SHA-256 is the standard for most use cases — digital signatures, certificate fingerprints, git commits, file integrity. SHA-512 offers higher security margins at a small speed cost. SHA-1 is deprecated — broken for collision resistance since 2017 (SHAttered attack). Do not use SHA-1 for any security-critical application. Never use MD5 for security.

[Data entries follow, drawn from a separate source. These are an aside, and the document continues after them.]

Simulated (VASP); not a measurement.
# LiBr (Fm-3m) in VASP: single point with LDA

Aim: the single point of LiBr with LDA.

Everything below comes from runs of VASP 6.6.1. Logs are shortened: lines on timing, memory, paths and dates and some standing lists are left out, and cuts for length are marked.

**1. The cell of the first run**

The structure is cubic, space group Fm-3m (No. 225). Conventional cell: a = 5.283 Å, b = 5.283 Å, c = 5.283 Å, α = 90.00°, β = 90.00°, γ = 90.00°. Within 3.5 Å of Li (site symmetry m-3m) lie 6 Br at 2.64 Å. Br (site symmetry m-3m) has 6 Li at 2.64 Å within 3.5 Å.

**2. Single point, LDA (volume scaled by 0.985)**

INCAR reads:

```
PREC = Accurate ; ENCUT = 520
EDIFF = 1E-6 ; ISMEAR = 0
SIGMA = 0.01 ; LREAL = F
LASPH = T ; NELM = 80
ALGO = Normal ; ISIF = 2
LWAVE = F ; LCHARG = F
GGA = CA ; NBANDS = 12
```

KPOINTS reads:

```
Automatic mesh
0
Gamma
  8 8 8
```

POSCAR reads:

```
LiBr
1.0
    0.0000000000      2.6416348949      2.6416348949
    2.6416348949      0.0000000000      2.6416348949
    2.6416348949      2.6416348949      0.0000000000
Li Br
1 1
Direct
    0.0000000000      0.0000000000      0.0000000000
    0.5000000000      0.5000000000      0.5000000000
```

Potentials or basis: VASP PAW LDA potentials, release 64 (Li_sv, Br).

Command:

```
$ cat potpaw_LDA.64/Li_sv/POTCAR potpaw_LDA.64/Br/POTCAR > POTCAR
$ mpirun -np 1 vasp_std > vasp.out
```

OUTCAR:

Is this tool safe for sensitive data?
Yes. All hashing uses the browser's SubtleCrypto API. No data is sent to any server — this page works fully offline after the initial load. To verify: open DevTools → Network → hash some text → confirm zero outbound requests.
What is HMAC used for?
HMAC (Hash-based Message Authentication Code) signs a message with a shared secret key. Without the key, the signature cannot be reproduced. Common uses: Stripe webhook verification, JWT signing (HS256), API request signing, and password hashing (as part of PBKDF2). Unlike a plain hash, HMAC cannot be pre-computed without the key, preventing rainbow table attacks.
Can two different inputs produce the same hash?
Theoretically yes (that's a "collision") — but SHA-256 has 2²⁵⁶ possible outputs, making deliberate collisions computationally infeasible with current hardware. SHA-1, however, was demonstrated colliding in practice in 2017. For SHA-256 and above, collision resistance is not a practical concern.